Every day Poets & Writers Magazine scans the headlines—from publishing reports to academic announcements to literary dispatches—for all the news that creative writers need to know. Here are today’s stories:
Barnes & Noble has created a service for self-published authors [2]—NOOK Press. (GalleyCat)
The New York Daily News has choice words for actor and Yale PhD student James Franco's literary criticism [3]: “Franco doesn’t do much more than summarize the plots of novels with little more critical scrutiny than you’d see in a middle-school book report.”
Jon Tribble visits the life and work of poet Jake Adam York [4], who died unexpectedly last year at age forty. (Los Angeles Review of Books)
“You create elaborate disaster fantasies that you project onto your life. [5]” On his blog, author Alexander Chee lists the signs that may indicate you're a fiction writer.
From “countdown clocks” to a “chosen one,” Lit Reactor lists ten storytelling clichés to avoid [6].

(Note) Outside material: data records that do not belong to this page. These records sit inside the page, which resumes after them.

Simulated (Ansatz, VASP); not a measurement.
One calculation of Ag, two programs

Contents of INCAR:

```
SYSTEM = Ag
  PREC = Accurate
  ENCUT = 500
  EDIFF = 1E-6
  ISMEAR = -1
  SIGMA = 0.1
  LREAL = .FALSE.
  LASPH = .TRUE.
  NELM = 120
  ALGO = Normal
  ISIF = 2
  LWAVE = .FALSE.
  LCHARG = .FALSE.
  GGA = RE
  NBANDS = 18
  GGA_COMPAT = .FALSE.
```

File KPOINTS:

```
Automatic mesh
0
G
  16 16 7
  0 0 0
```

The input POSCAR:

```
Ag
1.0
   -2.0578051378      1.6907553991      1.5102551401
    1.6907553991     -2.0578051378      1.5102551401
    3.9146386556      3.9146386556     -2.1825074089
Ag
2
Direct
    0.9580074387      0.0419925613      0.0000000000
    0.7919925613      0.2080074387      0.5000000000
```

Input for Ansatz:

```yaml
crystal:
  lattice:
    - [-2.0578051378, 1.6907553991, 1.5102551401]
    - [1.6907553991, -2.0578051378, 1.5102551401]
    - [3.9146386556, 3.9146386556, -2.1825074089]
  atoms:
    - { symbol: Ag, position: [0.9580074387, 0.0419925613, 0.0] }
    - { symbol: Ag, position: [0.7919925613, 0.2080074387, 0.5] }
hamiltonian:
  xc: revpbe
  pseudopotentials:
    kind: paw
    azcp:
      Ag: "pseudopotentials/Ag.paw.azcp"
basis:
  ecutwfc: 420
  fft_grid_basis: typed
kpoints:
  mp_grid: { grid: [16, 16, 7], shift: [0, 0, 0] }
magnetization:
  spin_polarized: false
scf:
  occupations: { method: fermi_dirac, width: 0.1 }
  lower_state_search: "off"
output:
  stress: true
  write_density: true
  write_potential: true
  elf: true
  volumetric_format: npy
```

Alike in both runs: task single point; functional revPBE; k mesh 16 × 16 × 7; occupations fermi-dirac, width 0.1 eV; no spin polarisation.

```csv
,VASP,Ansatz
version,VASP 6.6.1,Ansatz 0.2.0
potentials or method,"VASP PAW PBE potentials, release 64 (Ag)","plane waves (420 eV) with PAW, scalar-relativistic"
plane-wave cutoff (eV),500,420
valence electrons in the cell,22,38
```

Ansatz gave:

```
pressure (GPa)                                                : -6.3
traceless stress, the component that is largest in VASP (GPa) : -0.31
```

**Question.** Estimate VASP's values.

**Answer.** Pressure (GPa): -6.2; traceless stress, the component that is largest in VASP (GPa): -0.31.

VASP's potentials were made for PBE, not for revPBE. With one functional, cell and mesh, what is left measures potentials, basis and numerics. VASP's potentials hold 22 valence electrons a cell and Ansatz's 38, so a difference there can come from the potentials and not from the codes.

“I despaired. It was time to despair. I was on version thirty-three.” Terese Svoboda details the path to her first novel [7]. (Quivering Pen)
Paul Auster and J.M. Coetzee, Lillian Hellman and Dashiell Hammett [8]—for the Los Angeles Times, critic Carolyn Kellogg discusses a seeming trend of books “pairing cultural masters.”
Meanwhile, Robert Pinsky examines the poems and literary friendship of Robert Bridges and Gerard Manley Hopkins [9].